MGM Movie Unit Expected to Be Sold in Complex Hollywood Deal

Times Staff Writer

MGM/UA Communications Co., a major movie and television studio, is expected to sell its Metro-Goldwyn-Mayer Pictures unit in a complex spinoff under which investor Burt Sugarman and movie producers Jon Peters and Peter Guber will end up with 25% of the company, according to industry sources.

Investor Kirk Kerkorian, who owns 82% of MGM/UA, will personally buy the balance of the unit after first offering its shares to shareholders of the parent company.

The cash value of the deal was not immediately clear and details reportedly were still being worked out over the weekend. One source familiar with the transaction said MGM/UA will use the cash it raised to help pay debt or fund future movies and television projects.

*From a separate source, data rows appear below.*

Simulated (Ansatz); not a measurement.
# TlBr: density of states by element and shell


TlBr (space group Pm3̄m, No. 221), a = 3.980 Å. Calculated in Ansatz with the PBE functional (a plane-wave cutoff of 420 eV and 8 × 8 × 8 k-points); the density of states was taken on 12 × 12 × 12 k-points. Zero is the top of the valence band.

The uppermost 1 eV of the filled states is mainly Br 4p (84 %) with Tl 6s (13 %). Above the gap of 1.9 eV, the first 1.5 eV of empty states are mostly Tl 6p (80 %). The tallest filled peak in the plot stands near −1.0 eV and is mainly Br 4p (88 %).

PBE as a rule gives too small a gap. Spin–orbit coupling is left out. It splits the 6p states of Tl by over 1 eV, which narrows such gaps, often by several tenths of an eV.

MGM/UA Chairman Lee Rich declined to comment on the transaction, and the Sugarman group did not return calls. An announcement, however, is expected as early as Monday.

MGM/UA had previously said it was entertaining offers for all or part of the studio. Sony Corp. had been among several potential buyers said to be interested in the studio, raising the prospect that a Japanese company would make its first entry into Hollywood.

Asking Price

Apparently, the new company would include MGM’s famous lion logo and its movie and TV production unit. One source said Kerkorian had been asking about $200 million for the MGM unit and roughly $1 billion for the whole company, prices that some prospective buyers had considered high.

At Friday’s $15.75-per-share closing price for MGM/UA stock, the company’s 50 million shares were valued at $787.5 million. As rumors that Sugarman was buying the MGM unit spread through Hollywood, MGM/UA stock rose nearly $1 on the New York Stock Exchange.

MGM’s 3,000-film library had already been sold to Turner Broadcasting Systems Inc. for more than $1 billion in 1986, and the studio’s Culver City lot was subsequently sold to Lorimar-Telepictures Corp.

It appears that shareholders in the parent company would continue, at least for the time being, to own the studio’s United Artists unit, along with its 950-film library, which includes the “Rocky” and “Pink Panther” films.


Earlier this year, Giant Group Ltd.--a Beverly Hills-based holding company controlled by Sugarman--failed in a fiercely contested effort to take over Media General, owner of newspaper and broadcast stations, for about $1.8 billion.

The 47-year-old investor became associated with Guber and Peters last December, when he merged Barris Industries Inc.--a TV production and syndication firm he headed--with a private, independent movie production company owned by the two producers.

Barris is best known for its popular shows “The All New Dating Game” and “The New Newlywed Game.” Guber and Peters have produced a number of films, including “The Witches of Eastwick,” “The Color Purple,” “Innerspace” and “Midnight Express,” and are counted among Hollywood’s wealthier independent producers.

At the time of the merger, Peters said, “I want to build another MCA,” referring to one of the entertainment industry’s largest conglomerates.

For MGM/UA, the spinoff would resolve only part of the uncertainty that has plagued the company since Kerkorian earlier this year announced his planned restructuring, only the latest in a long string of such moves.

Uncertain Future

It wasn’t clear, for instance, whether the spinoff would keep MGM’s production team, which is headed by veteran executive Alan Ladd Jr., nor whether Kerkorian would continue to try selling the United Artists unit. United Artists appears to account for the largest part of the parent company’s value because of its film library.


Despite some successes--including the movie “Moonstruck” and the TV series “thirtysomething,” both produced by the MGM unit--the company has been plagued by losses and is said to have exhausted much of the cash it had available to fund new films and programs.

For the nine months ended May 31, MGM/UA lost $10.8 million compared to a loss of $41.9 million in the same nine-month period a year earlier.